Our Monthly Newsletter

Friday, September 4, 2015

Newsletters. Yep, newsletters. That’s what we’re talking about here.

One of the main discussions we had while setting up our podcast was newsletters. Personally, I am not a huge fan of newsletters and found myself waffling back and forth over whether or not they are worth the trouble. We talked it over for quite some time – we sat down and chatted about it, we listed out the pros and cons, listed what we hate about them and what we love. Eventually we found our four major reasons to not do a newsletter are:

1. Newsletters can be super annoying
2. People might not read them
3. They take a lot of work and we are already pretty stinkin’ busy
4. Who likes coding an HTML email. I mean seriously.

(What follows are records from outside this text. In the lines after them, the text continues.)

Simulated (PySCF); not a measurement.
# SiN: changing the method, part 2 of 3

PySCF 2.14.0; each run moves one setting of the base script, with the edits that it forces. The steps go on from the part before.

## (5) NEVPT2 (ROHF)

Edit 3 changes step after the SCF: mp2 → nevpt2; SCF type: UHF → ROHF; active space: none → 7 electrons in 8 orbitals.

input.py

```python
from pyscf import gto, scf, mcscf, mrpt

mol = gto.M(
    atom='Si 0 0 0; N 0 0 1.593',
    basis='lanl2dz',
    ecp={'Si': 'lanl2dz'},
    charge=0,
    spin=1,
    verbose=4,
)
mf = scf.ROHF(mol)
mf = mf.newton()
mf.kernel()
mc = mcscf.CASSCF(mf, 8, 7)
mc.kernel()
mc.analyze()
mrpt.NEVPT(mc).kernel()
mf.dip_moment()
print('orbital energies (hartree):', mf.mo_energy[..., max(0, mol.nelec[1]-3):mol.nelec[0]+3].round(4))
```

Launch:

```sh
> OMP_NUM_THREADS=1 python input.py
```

I know this looks ominous, so before we get too far into it, though, I want to throw out this spoiler:

We are absolutely doing a monthly newsletter

We are excited about our monthly newsletter. We want you to sign up for it and converse with us about, and through our newsletter.

That being said, we didn’t come to this conclusion lightly. The list of reasons to not do a newsletter was nearly filled up. We were getting pretty glum for newsletters and nearly had it all come to a no vote. After more of the talking, though, we started to come around. This happened not because we listed out a bunch of pros. Nope, this started when we began squashing the four biggest cons.

1. Newsletters can be super annoying

I personally dread the email newsletters that pop up and I barely notice but feel obligated to at least suffer a cursory glance through the headlines because I once thought it was cool but I just haven’t found the will to meander down the page to that elusive “unsubscribe” button.

On top of them being super annoying they are usually filled to the brim with marketing jargon and ads. I hate being sold to. It’s awful. It’s absolutely my least favorite thing. So, if we started a newsletter that contained ads on ads on marketing jargon on ads, I might just punch myself right in the face.

Why, oh why then, would anyone want to take part in a newsletter. Well, I had an epiphany when one of my favorite monthly newsletters came to mind. Gaslight, a Cincinnati, OH based software development shop has a monthly email newsletter that I actually enjoy receiving. In order to squash the cons, I brought this newsletter up to find out why it was so much better than most others.

For one, they send it out once a month. This isn’t an overwhelming amount of required interaction on my part. Their schedule seems more than fair. It gives me enough time to enjoy the rest of my life and be a little surprised – and delighted – when their newsletter shows up.

Second, they put out good content. I want to read what they share. It’s interesting stuff and I enjoy it. It doesn’t come across as a marketing platform to help push their agenda. Instead, it comes across as a neighborly wave an easy “Hey there fella, hope you haven’t forgotten about some of the cool stuff we’re doing.”

2. People might not read them

The pairing of good content in a manageable timeframe pretty much solves this one. People will be much more likely to read our newsletters if we make them interesting and have pieces of stuff they can use. If we are taking up some of their time, then we better make it worth it.

3. They take a lot of work and we are already pretty stinkin’ busy:

Yep, it takes time to develop good content; to whittle down that tree trunk of crap to get that grandiose content canoe. It takes creativity to come up with something that is not only pertinent, but also engaging and worthwhile. We don’t want that content canoe to sink!

One major point we found was that if we were to not do this, we would be totally selfish. We would be selfish to not take the opportunity and open another avenue of engagement with the people we want to engage with. If there are ten people we get to engage with each month, then that is worth our time. If someone is giving up their time to listen to our podcast, or to comment on our page, or to send us a message, then we are lucky to have that opportunity for conversation. Therefore, we figure that if even a few people are willing to spend time reading it, then we would be selfish and lazy if we did not take the time to develop our newsletter to the best of our abilities.

4. HTML emails are the worst

They aren’t fun to code. There are so many limitations on the code. You can’t use typefaces that you like. You barely can use images that you like. They are cumbersome, inflexible, and a pain to code.

Yep, so that #4 doesn’t really have any pros to it. That’s okay though.

At the end of the day, it’s the same concept with which we are approaching our show: If we put together good, meaningful content that people can relate to, then we can start up significant conversations within the community. We absolutely do not want to limit the opportunities for these conversations. So, even though HTML emails are not that fun, we will be taking this on and sharing them each month beginning September, 2015. It will be worth reading and there will be fun content. So please, please, please do not allow my treacherous journeys into HTML email world to become fruitless. Sign up for our monthly newsletter and we promise you that it will be worth it. If not, you can yell at us later.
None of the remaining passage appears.